Agnes Collier, then a thirteen years old student at Cheltenham Girls College, lost her mother and sustained devastating spinal injuries in a terrible car accident in 2009. Last November she received the biggest payout ever achieved in a UK personal injury case: £7.25m plus an index-linked Periodic Payment Order (PPO) of £270,000 each year to cover the costs of care for the rest of her life. Courts are increasingly favouring PPOs over lump sums to ensure that the injured party never runs out of money; in effect transferring the life expectancy, inflation and investment risk from the claimant to the insurer. There have been close to 400 PPOs awarded, mostly relating to catastrophic motor accident injuries especially affecting young people. The financial implications for the insurance industry are increasingly acute.
Reserving long-tail business is challenging enough but affixing a value to a PPO liability that might continue for 30-50 years or more is extremely difficult because no reliable actuarial tables on the life expectancy of severely incapacitated people currently exist. The index of care costs (ASHE 6115) to which PPOs are linked has its own unique trends that are proving equally hard to predict. Such uncertainty as to both the longevity and funding has a huge impact potentially on the adequacy of insurers’ claims reserves. Worse still the attitude of reinsurers, who are bearing the brunt of these large losses, is toughening. Some insist on a “capitalisation clause” that pushes the PPO tail back on to insurers or reinsurance premium hikes of 30-40%. Companies like Aviva, who ironically sold their US life business at the end of last year but have a fair share of UK PPOs, find themselves drifting into the scope of Solvency II provisions for annuities and the higher capital charges these represent.

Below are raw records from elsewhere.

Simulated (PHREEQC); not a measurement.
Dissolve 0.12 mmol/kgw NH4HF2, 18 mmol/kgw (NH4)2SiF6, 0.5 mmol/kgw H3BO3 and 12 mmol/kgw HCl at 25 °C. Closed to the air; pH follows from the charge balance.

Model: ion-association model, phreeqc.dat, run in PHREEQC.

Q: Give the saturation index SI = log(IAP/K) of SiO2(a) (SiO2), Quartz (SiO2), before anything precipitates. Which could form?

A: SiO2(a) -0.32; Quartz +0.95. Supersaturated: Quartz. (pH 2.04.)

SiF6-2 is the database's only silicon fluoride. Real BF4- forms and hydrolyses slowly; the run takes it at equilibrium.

PPOs are currently few in number but can be very large in quantum and a big headache for the industry. Unless a real danger of insurer insolvency emerges, Government is unlikely to take back the tail-risk. There has been some talk in the market about insurers pooling their PPO exposures and this might indeed widen the range of management, investment and reinsurance options. In addition businesses such as Swiss Re and Berkshire Hathaway have reportedly tried to joint-venture their life assurance and financial market capabilities to develop a new commercial reinsurance solution. If successful, it will not come soon enough for UK motor insurers tackling the daunting financial consequences of an ever-increasing number of PPOs handed down by the courts.
No one wants those seriously injured like Agnes Collier to run out of money. If investment assumptions prove inaccurate or care is required for a longer period than expected, then it is not unreasonable that as a matter of public policy the insurers of the party responsible carry that risk. However, society needs to understand that this comes at a price. Loading insurers’ balance sheet with uncertainty consumes capital, the cost of which will ultimately fall back on to the policyholder either via higher premiums, narrower coverage or smaller limits.
Around 2004-05 when I was reporting on this for Post Magazine the concern was that annuity markets were the only sensible option for liability insurers who would need a financing mechanism for PPOs. Back then I believe there were only two possible markets – AIG and one other (the name escapes me) – who would underwrite lump sum payments, although there was talk about new products on the horizon with defendant lawyers keen to support their clients by brokering deals between the GI and life markets. With only 400 PPOs awarded, is there enough scale yet for market-based solutions to come forward?
Interesting piece,Roger. You are right that while the insurance / reinsurance industry has yet to reach a consensus on how to handle PPOs (and may not for many years) ultimately the cost will be borne by the insuired public ( or if not them, then society as a whole)
As Ralph Savage alludes in his comment, the uncertainties presented by PPOs should really fall into the domain of the life, rather than non-life, market but as yet no solution has emerged from that source. The small number of PPOs to date is clearly a factor but the emergence of a competitive, fully function market in annuities for these exposures appears still to be a long way off.
A PPO is the only way of ensuring that a claimant with continuing care requirements is compensated to ensure that they obtain what they need for as long as they need it. Everything else either under or over compensates them. Their availability and the option of the court to make such an award brings an interesting dimension to the Discount Rate consultation.
Claimants do not have to take any investment risk if they opt for a PPO so should the rate applied to the lump sum approach reflect true investment returns not a fiction around an investment strategy which is never adopted in practice?